Nat’lUnion Fire Ins. Co. of Pittsburgh, Pennsylvania v. Alticor, Inc., 466 F.3d 456, 457-58 (6th Cir.
2006), vacated on other grounds, 472 F.3d 436 (6th Cir. 2007); see also Nissan N. Am., Inc. v.
Johnson Elec. N. Am., Inc., No. 09-11783, 2011 U.S. Dist. LEXIS 51115, at *18 (E.D. Mich. May
12, 2011) (“In finding that a ‘reasonable probability’ exists that some “specifically identifiable
impropriety” occurred, it is appropriate for this Court to look to the applicable rules of professional
conduct.”). The “Rules of Professional Conduct adopted by the Michigan Supreme Court . . . apply
to members of the bar of this court and attorneys who practice in this court.” E.D. Mich. L.R 83.22.

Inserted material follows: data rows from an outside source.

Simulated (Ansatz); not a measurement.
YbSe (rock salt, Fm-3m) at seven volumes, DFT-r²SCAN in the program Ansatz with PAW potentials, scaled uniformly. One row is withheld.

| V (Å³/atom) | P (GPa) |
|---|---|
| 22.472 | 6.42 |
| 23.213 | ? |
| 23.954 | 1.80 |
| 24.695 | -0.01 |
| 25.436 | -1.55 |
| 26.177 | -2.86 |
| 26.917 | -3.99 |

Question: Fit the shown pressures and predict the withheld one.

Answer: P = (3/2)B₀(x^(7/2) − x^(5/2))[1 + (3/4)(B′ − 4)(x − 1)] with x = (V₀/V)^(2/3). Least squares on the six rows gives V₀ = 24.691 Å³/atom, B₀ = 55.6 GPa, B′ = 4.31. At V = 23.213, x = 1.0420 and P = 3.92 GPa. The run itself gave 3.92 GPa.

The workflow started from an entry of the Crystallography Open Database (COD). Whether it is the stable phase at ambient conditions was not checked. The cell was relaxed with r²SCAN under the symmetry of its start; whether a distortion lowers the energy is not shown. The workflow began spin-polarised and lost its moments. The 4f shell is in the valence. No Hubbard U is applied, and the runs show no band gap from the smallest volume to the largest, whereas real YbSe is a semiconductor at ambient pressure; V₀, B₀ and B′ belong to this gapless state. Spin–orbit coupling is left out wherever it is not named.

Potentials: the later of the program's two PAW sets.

Here, Plaintiff relies upon the following Michigan Rules of Professional Conduct to support
his motions:
Rule 1.7 Conflict of Interest: General Rule
(a) A lawyer shall not represent a client if the representation of that
client will be directly adverse to another client, unless:
(1) the lawyer reasonably believes the representation will not
adversely affect the relationship with the other client; and
(2) each client consents after consultation.
Rule 1.8 Conflict of Interest: Prohibited Transactions
7
(b) A lawyer shall not use information relating to representation of a
client to the disadvantage of the client unless the client consents after
consultation, except as permitted or required by Rule 1.6 or Rule 3.3.
Rule 1.9 Conflict of Interest: Former Client
(a) A lawyer who has formerly represented a client in a matter shall
not thereafter represent another person in the same or a substantially
related matter in which that person’s interests are materially adverse
to the interests of the former client unless the former client consents
after consultation.
(b) Unless the former client consents after consultation, a lawyer
shall not knowingly represent a person in the same or a substantially
related matter in which a firm with which the lawyer formerly was
associated has previously represented a client
(1) whose interests are materially adverse to that person, and
(2) about whom the lawyer had acquired information protected by
Rules 1.6 and 1.9(c) that is material to the matter.
(c) A lawyer who has formerly represented a client in a matter or
whose present or former firm has formerly represented a client in a
matter shall not thereafter:
(1) use information relating to the representation to the disadvantage
of the former client except as Rule 1.6 or Rule 3.3 would permit or
require with respect to a client, or when the information has become
generally known; or
(2) reveal information relating to the representation except as Rule
1.6 or Rule 3.3 would permit or require with respect to a client.
MRPC 1.10 Imputed Disqualification: General Rule
(a) While lawyers are associated in a firm none of them shall
knowingly represent a client when anyone of them practicing alone
would be prohibited from doing so by Rule[] . . . 1.9(a).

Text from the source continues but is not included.